Wednesday 18 February 2009
Altermodern
The Nicolas Bourriaud curated Tate Triennial, Altermodern, has been generating plenty of discussion – much of it negative. I’m the first to get grumpy with contemporary art, but to my surprise I enjoyed a lot of the Tate’s exhibition. Much of the criticism, such as Rachel Campbell-Johnston in the Times, Jackie Wullschager in the FT and Waldemar Janusczek in the Sunday Times, has been pitched very much against the artists’ and Bourriaud’s use of theory. In one sense one should be used to this with the mainstream press – they’ve always been scared of intellectuals that go beyond the merely middlebrow. But surely their art critics should be obliged to be at least a little up-to-date with the cutting edge in contemporary thought? Doesn’t that kind of come with the job description?

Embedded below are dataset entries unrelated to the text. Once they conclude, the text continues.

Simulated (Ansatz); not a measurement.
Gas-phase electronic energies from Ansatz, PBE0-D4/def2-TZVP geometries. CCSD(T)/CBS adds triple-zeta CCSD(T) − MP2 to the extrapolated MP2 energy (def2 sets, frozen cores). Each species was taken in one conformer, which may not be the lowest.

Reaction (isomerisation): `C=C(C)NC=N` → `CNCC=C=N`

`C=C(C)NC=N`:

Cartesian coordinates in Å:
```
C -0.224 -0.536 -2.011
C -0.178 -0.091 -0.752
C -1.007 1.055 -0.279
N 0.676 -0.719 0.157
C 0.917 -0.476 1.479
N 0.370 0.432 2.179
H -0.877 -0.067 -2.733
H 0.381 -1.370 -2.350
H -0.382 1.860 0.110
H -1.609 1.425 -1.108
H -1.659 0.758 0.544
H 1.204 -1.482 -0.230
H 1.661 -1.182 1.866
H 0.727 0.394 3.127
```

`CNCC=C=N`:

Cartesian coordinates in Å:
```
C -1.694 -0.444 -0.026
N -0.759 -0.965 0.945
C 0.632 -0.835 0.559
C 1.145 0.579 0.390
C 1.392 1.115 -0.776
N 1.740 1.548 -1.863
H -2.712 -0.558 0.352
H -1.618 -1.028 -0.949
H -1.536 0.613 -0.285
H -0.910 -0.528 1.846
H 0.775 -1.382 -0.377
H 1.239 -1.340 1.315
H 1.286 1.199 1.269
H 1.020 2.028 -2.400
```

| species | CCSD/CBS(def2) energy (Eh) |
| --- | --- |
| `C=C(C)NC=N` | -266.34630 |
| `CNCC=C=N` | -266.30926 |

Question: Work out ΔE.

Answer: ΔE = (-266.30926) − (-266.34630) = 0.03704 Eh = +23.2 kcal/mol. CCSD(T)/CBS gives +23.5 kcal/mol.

In this context, the latest issue of Art Monthly (February 09; nothing available to read online, I’m afraid) is to be recommended, with no less than three excellent pieces that amount to a critical engagement with the issues surrounding the Tate’s Altermodern. There’s a wonderful interview with radical artist Francis Alys (not at the Tate, but one who could be indicated as an exemplary practitioner of Bourriaud’s earlier headline concept, Relational Aesthetics); a great piece by Dave Beech on the possibilities for critical art after Postmodernism, where he tackles Bourriaud’s concept of the Altermodern within a historical and theoretical context; and finally Maya and Reuben Fowkes on the relationship between art and theory, where they explore a curator’s relationship to art theory and how it can be used and abused.